SYDNEY, Oct 11 (Reuters) - Australia’s largest telecom firm, Telstra Corp Ltd, wrote an apology to shareholders on Thursday to head off a vote against executive pay at its annual meeting, after a tumultuous year where profit fell and shares hovered near all-time lows.
Telstra has struggled for growth as competition and technology hammer its mainstay businesses, pounding its share price and pushing it to its weakest annual profit in six years in August.
The company has already cut executives’ bonuses by nearly a third, which it re-iterated in the letter, sent out days before shareholders vote on pay structures at the company’s annual general meeting in Sydney on Oct. 16.
Telstra is keen to avoid a protest vote because if more than a quarter of shareholders disapprove of the pay packets in consecutive years it triggers a vote to spill the board under Australian law.
“We know that a number of you are disappointed with this year’s remuneration outcome,” Telstra Chairman John Mullen wrote in a note address to shareholders and released to the Australian Securities Exchange on Thursday.
“We perhaps did not provide enough transparency around some of the metrics that we adopted to measure management performance and the reasons as to why these were chosen. For this we apologise,” he wrote.
Only 9 percent of shareholders voted against the executives’ remuneration last year, however Telstra is bracing for a stronger vote this time after large proxy advisor CGI Glass Lewis recommended shareholders oppose it.
CGI Glass Lewis found the pay structure placed overly heavy reliance on customer satisfaction metrics and meeting earnings targets, however lacklustre.
Telstra Chief Executive Officer, Andy Penn, was entitled to a salary of A$2.4 million ($1.7 million) in cash, plus bonuses worth just over A$2 million in cash and shares for the 2018 financial year, according to the annual report.

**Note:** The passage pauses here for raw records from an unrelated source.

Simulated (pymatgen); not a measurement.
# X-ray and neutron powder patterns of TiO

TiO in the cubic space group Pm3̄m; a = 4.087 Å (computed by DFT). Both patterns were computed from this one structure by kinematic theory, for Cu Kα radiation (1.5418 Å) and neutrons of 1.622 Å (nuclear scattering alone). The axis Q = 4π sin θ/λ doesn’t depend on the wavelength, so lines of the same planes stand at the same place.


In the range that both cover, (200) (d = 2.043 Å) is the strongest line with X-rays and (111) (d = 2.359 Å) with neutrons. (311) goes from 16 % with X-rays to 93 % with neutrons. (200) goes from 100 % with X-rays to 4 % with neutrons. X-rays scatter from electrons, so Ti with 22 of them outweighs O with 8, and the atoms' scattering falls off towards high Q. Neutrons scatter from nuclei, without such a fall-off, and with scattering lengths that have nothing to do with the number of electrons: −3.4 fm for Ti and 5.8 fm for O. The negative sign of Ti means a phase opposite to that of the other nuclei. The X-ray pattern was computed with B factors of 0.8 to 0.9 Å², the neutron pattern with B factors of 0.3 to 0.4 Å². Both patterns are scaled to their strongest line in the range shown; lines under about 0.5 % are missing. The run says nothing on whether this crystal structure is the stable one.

Telstra dominates Australia’s mobile telephone and broadband markets, but its business has been upended by a new government broadband network.
In response Telstra has unveiled a plan to slash 8,000 jobs - a quarter of its workforce - as well as flagging asset sales.
Telstra shares have shed 10.8 percent for the year to date and almost halved since Penn took charge in May 2015.
On Thursday Telstra shares fell 1.4 percent in a plunging broader market, which dropped 2 percent.